Sissie is in love. She has been telling me her feeling openly and I felt so bad for keeping things from her. I almost wanna ask her to pray for me, to have this feeling removed. But, I am just another coward after all. I dare not tell her the truth. I dare not let her know what's going on at my end.
Watching the new tv series about 新謠, and I immediately think about him. I know he would like this new tv series. Watching Triumph in the skies II and thinking of him too. I am totally 無藥可救了!I miss him very much.
Today, I was taking bus 30 to HBF, it was a long journey. I got down from the bus as I thought I have arrived at my destination after more 1 hour of bus journey, then I walked for about 3 bus stop later, and realised that I alighted at the wrong bus stop after seeing the ARC building. I had another choice of taking trim from TB station, but I chose to went back to the nearest bus stop. A lot of memories there and I don't want to be reminded again. I avoided to take train and chose the longer journey from my house to HBF to avoid all the unnecessary memories come back to me, and yet, I alighted at the wrong bus stop and saw the building that we went together before.

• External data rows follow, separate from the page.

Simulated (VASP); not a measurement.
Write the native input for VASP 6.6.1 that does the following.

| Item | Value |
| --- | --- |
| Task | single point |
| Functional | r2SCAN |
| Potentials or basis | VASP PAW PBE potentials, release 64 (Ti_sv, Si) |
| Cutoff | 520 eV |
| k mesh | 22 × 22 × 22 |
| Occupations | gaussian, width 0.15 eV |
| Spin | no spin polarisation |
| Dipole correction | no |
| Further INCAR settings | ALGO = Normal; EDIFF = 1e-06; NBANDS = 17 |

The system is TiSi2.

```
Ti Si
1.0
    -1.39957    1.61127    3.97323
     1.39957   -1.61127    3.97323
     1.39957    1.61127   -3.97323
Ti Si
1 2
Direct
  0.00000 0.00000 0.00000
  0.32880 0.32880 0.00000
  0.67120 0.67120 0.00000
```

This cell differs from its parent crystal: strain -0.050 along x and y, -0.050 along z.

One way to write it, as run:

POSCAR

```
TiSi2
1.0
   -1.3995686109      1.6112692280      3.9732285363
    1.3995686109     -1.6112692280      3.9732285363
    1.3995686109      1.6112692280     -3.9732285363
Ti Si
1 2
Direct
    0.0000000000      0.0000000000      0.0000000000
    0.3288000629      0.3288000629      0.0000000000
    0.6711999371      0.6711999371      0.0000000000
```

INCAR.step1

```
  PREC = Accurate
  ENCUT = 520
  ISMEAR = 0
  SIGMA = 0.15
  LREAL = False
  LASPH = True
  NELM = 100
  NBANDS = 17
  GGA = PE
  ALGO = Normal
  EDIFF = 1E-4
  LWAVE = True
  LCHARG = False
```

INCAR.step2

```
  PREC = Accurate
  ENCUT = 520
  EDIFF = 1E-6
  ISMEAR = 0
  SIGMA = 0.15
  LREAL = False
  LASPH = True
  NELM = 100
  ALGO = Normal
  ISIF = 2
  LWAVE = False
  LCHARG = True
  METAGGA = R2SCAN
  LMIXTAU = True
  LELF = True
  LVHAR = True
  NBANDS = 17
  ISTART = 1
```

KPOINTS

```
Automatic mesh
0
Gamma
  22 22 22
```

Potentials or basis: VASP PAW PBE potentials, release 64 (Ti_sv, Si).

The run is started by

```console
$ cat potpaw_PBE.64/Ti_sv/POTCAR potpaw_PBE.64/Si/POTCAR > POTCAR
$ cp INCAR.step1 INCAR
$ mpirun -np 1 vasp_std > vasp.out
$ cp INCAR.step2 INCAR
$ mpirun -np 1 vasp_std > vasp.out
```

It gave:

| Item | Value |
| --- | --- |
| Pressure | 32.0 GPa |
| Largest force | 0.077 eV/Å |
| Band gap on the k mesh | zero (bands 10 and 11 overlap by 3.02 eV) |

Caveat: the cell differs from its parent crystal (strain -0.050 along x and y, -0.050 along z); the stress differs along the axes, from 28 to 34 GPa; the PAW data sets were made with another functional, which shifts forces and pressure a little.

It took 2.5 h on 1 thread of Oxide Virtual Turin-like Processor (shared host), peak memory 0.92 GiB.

We both know we can't continue this friendship. I know my feelings towards him. I bet he knew my feelings too, that's why he is avoiding me. I knew he doesn't like me the way I like him. I knew that he see me as a friend only. I knew how wrong it is but i don't know why the feeling kept growing.. Deeper and deeper... I am suffocating... I can't handle it anymore... Should I just let him know my feeling and let him end our friendship? I hardly wanna take the risk. But I think this is the only way stop me, by ending our friendship. I won't be able to see him using the name of friend.
Honestly, I don't want us to end this way, my heart is bleeding by thinking that we will end this way. But perhaps this is the only way. Lord, help me, help us.